Shares of Wynn Resorts (NASDAQ: WYNN) took a hit in Monday’s after-hours session despite the casino operator’s announcement of an enhanced share repurchase program worth $1 billion. The selloff was triggered by disappointing third-quarter results.
At this writing, Wynn’s stock was down 3.45% in extended trading after the company reported non-GAAP earnings per share of 90 cents on revenue of $1.69 billion for the third quarter. Analysts had anticipated earnings of $1.10 per share on sales of $1.73 billion. The performance in Macau, Wynn’s largest market, was a key factor behind the lackluster results. Revenue and earnings before interest, taxes, depreciation, amortization, and restructuring or rent costs (EBITDAR) at the Wynn Palace integrated resort declined on a year-over-year basis.
Wynn Macau casino hotel showed improved results during the July to September period, but this performance was not strong enough to compensate for the declines at its sister property. Operating revenues from Wynn Macau amounted to $352 million for the third quarter of 2024, a rise of $56.9 million from $295 million in the same period of 2023. Adjusted Property EBITDAR for Wynn Macau was $100.6 million for the third quarter of 2024, compared to $77.9 million in the third quarter of 2023.

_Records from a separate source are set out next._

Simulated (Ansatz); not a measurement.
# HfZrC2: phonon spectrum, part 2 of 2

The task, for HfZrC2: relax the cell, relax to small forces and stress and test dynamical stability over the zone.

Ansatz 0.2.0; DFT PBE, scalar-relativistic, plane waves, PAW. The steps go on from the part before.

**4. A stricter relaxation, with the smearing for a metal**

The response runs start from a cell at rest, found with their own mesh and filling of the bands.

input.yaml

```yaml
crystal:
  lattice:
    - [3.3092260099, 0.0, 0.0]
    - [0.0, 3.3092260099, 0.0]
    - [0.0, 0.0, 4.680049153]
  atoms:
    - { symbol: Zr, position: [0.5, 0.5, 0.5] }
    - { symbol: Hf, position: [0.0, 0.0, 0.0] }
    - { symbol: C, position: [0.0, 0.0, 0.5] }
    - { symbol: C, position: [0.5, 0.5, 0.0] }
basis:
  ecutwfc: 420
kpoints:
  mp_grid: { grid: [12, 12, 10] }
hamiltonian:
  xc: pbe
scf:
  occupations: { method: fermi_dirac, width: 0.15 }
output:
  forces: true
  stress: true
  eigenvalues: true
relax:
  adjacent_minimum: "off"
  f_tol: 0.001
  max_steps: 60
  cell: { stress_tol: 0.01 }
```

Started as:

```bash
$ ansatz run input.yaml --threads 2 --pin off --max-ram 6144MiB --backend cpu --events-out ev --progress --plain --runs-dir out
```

While the Chinese territory underperformed in the third quarter, it could become a growth driver in the current quarter, with analysts highlighting that October’s gross gaming revenue (GGR) in Macau exceeded expectations, potentially signaling a strong overall performance for the quarter.
This year, several gaming companies have announced share repurchase programs. Wynn Resorts, based in Las Vegas, significantly boosted its existing buyback initiative. On Nov. 1, Wynn’s board approved the increase of the buyback program to $1 billion. As of Sept. 30, the previous buyback plan had $247.7 million in capacity remaining after Wynn repurchased $117.7 million of its own stock during the third quarter.
“We are excited about the outlook for the company, and we will continue to focus on driving long-term returns for shareholders,” stated CEO Craig Billings.
Wynn joins competitors like Caesars Entertainment (NASDAQ: CZR) and Las Vegas Sands (NYSE: LVS) in unveiling new buyback programs. The third-quarter buyback activity for Wynn was well-timed, occurring at an average price of $80.37, below the recent closing price of $95.65. By the end of September, Wynn had $1.34 billion in cash on hand and $11.79 billion in debt.
Wynn’s third-quarter performance was also impacted by its Las Vegas operations. Historically, Wynn has managed to balance out weak Macau results with strong performances in Las Vegas, but this was not the case from July through September.
During this period, revenue in Las Vegas declined by $11.8 million to $607.2 million, while adjusted property EBITDAR fell to $202.7 million from $219.7 million the previous year. The table games win percentage across Wynn’s two Las Vegas properties dropped to 23.3%, down from 26% during the same period last year.
This decline is indicative of the challenges Strip operators face with tough year-over-year comparisons, a point recently emphasized by analysts.